The Virginian-Pilot
                             THE VIRGINIAN-PILOT 

              Copyright (c) 1995, Landmark Communications, Inc.



DATE: Saturday, December 9, 1995             TAG: 9512090303

SECTION: LOCAL                    PAGE: B3   EDITION: FINAL 

SOURCE: BY STEVE STONE, STAFF WRITER 

DATELINE: NORFOLK                            LENGTH: Medium:   66 lines


NORFOLK COUPLE CLAIM $1.7 MILLION JACKPOT IN NICK OF TIME THEY HAD UNTIL 5 P.M. MONDAY TO TURN IN LOTTO TICKET.

Sometimes wrong is right.

Mac D. Spencer, 61, and his wife, Beatrice, 58, are the Virginia Lottery's newest Lotto winners. But they wouldn't have a $1.7 million jackpot if Spencer had played the numbers he meant to use.

``I wrote the numbers down wrong,'' the retired Coca-Cola Co. employee said Friday evening while relatives and friends laughed and celebrated at his home. ``But something just told me, `Play this number.' I've been playing it almost a year now.''

If that weren't lucky enough, consider this: The winning ticket has been sitting in the glove compartment of Spencer's car for six months. In fact, by 5:01 p.m. Monday, it would have been worthless.

The tale of Spencer's good fortune came to light Friday when he and his wife showed up at the Virginia Lottery's Hampton regional office. Surprised clerks quickly confirmed that the pink play slip with a single lottery number on it was the one they have been looking for.

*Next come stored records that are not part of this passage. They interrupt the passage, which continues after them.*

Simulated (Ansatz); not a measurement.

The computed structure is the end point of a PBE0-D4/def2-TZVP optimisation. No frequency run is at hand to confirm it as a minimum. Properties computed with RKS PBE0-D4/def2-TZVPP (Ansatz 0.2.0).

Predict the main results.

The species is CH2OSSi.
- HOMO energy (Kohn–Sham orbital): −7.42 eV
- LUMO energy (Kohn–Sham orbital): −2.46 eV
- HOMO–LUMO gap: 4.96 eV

The ticket was from the Lotto drawing of June 14. Winners have just 180 days to come forward and claim their prize, or it's given over to the State Literary Fund for teacher pensions and to make loans to local school districts.

Spencer said he had started playing the number - 10-14-16-17-19-41 - earlier in the year. But it was not the number he had been playing every week before that.

He had marked a play slip with the intended numbers - the ages of several family members - and had been using that slip each drawing. But the slip wore out over time.

Finally, earlier this year, ``the ticket wouldn't go through the machine,'' Spencer said. He transferred his numbers to a new slip, but made an error. He set the bad slip aside and wrote the correct numbers on yet another slip.

When he got to the counter, however, something told him to switch to the incorrect slip. He did.

And each drawing - including June 14 - he played that number and left the pink ticket in his car glove compartment.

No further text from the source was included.